I let my system run hot and quiet. I've a K7S5A with a Athlon T-bird 1333, quite a hot chip (hotter than yours at about 70W at full load compared with 62W for your Palomino 1600+; see
Anandtech's info on power dissipation). I use an Enermax Whisper PSU with adjustable fan speed, the external fan I run at about 2000rpm to keep it quiet, and an Alpha 8045 HSF carefully fitted with a very little Arctic Silver II, with the quietest Papst fan (19CFM output), all tucked away under my desk (keeps my feet toasty warm, not much air circulation though).
At stock speed, 1328MHz on this board, it's usually 33-35C system temp, and 57-59C CPU temp, full load (I run SETI@home 24/7), in an ambient temperature of >20C (all that hot air the PC makes). It's rock solid. Overclocking a little to 1427MHz (75W), it goes up to 35-37C system temp, 61-63C CPU temp. Rock solid. (By rock solid I mean, it never crashes, and as I say it runs 24/7/365.) Even when I let the system idle at stock speed, it still runs warm at 30-32C system temp, 52-54C CPU temp.

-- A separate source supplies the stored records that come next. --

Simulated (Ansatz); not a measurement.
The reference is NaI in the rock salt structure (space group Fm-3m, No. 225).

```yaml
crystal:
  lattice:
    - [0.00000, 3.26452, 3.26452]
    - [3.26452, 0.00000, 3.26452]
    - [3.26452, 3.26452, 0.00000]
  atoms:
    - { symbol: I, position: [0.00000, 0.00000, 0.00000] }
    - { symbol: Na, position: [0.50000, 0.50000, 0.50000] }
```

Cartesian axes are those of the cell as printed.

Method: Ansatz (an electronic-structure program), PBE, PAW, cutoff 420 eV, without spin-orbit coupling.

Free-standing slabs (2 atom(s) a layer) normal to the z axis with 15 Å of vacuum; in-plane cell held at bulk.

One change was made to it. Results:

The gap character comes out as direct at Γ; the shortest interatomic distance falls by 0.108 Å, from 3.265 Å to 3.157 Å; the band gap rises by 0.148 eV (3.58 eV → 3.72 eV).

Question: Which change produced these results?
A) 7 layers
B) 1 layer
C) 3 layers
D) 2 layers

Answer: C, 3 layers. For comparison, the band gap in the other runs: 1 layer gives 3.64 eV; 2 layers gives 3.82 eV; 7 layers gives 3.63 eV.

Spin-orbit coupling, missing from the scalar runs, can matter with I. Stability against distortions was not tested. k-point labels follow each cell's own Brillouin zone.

Moral of the story, such as it is, is yes, get a better HSF, and be very careful to fit it right with a suitably small amount of compound evenly spread; these chips can run scarily hot at their stock speeds or even with a slight overclock with perfect stability. The only other consideration might be the lifetime of the CPU - at these temps your CPU may have a lifetime of only 5 years' running or so; if you keep it really cool (under 40C) you can reasonably expect it to last several decades' running.